Sir Mick Davis is a lay leader of Britain’s Jewish community, described for his article in the online magazine Tablet, “How Israel Is Feeding BDS,” as “chairman of the Jewish Leadership Council in the United Kingdom and Founding Partner of X2 Resources LLP.” A business executive who grew up in South Africa (where he graduated from the Theodore Herzl School in Port Elizabeth), he lives with his wife and three sons in London.

Davis analyzes Israel’s current embattled situation sympathetically, but in a fair-minded and level-headed way.  He has plenty of scorn for the current leadership of the Palestinian Authority, while also praising the earlier state-building efforts of former prime minister Salam Fayyad.  Yet he sees Israel’s current political course as disastrous, and argues that Israel cannot be defended against BDS and against its enemies in general without embarking upon new policies.  And this is how he criticizes the recent anti-BDS initiative launched in the American Jewish community:

No attempt was made in this latest initiative to ask how our story must change. Rather, their question is merely to ask how the same story could be retold, even louder. No questions are asked about whether some actions of the Israeli government, regarding its settlement policy for example, or demolitions in the West Bank, are tying the hands of Israel’s friends overseas in our struggle against BDS. No serious reflection is undertaken on whether there are serious steps Israel could take on the ground that might bolster efforts to seek peace, or to improve the lives of ordinary Palestinians.

The failure to ask these questions results in courses of action that may attract even greater financial resources but are incapable of succeeding—like appointing a right-wing Evangelical Christian Zionist to lead the fight against BDS in the left-liberal heartland of American university campuses. Like branding his group the “Campus Maccabees,” a name more suited to a university’s Jewish soccer team than to groups who need to make a contemporary, liberal-democratic, secular case for Israel to the policy elites of the future. It’s a strategy of putting our fingers deeper into our own ears while shouting louder.

Davis sums up his recommendations as follows:

Our fight against extremists, delegitimizers and boycotters will only gain momentum if it is accompanied by a new story that tells credibly of a renewed Israeli vision of how to move from the current stagnation to a viable two-state solution supported by concrete Israeli actions on the ground. This vision should be rooted in a set of core government policies that encompass, among other things,

1) The cessation of new settlement activity.

2) Arrangements within Israel that create clear conditions for voluntary resettlement now within the green-line of those currently living in settlements in the West Bank which are not within the major blocs likely to remain part of Israel under a peace deal.

3) The mobilization by both Israel and the International Community of programs to rebuild and renew infrastructure in both Gaza and the West Bank that will provide water, electricity and sewerage solutions which are both fair and affordable.

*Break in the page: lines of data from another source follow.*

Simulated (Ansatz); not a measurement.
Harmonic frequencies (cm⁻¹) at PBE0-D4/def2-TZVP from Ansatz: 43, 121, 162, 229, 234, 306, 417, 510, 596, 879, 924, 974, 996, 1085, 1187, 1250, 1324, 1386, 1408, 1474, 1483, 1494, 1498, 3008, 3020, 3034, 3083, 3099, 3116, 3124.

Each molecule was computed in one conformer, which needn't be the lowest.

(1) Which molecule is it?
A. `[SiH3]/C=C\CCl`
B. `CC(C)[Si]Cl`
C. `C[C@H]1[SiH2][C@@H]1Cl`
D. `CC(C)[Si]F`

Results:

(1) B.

4) Constructive and continuous engagement by Israeli ministers with their Palestinian counterparts on specific programs that will incrementally facilitate free movement, investment, and entrepreneurship.

5) The recognition that today’s potential alliances within the greater region, as it grapples with the problems of an aggressive Iran and the march of ISIS, are a mechanism to find common cause in the resolution of the Palestinian conflict, which is essential to Israel’s security.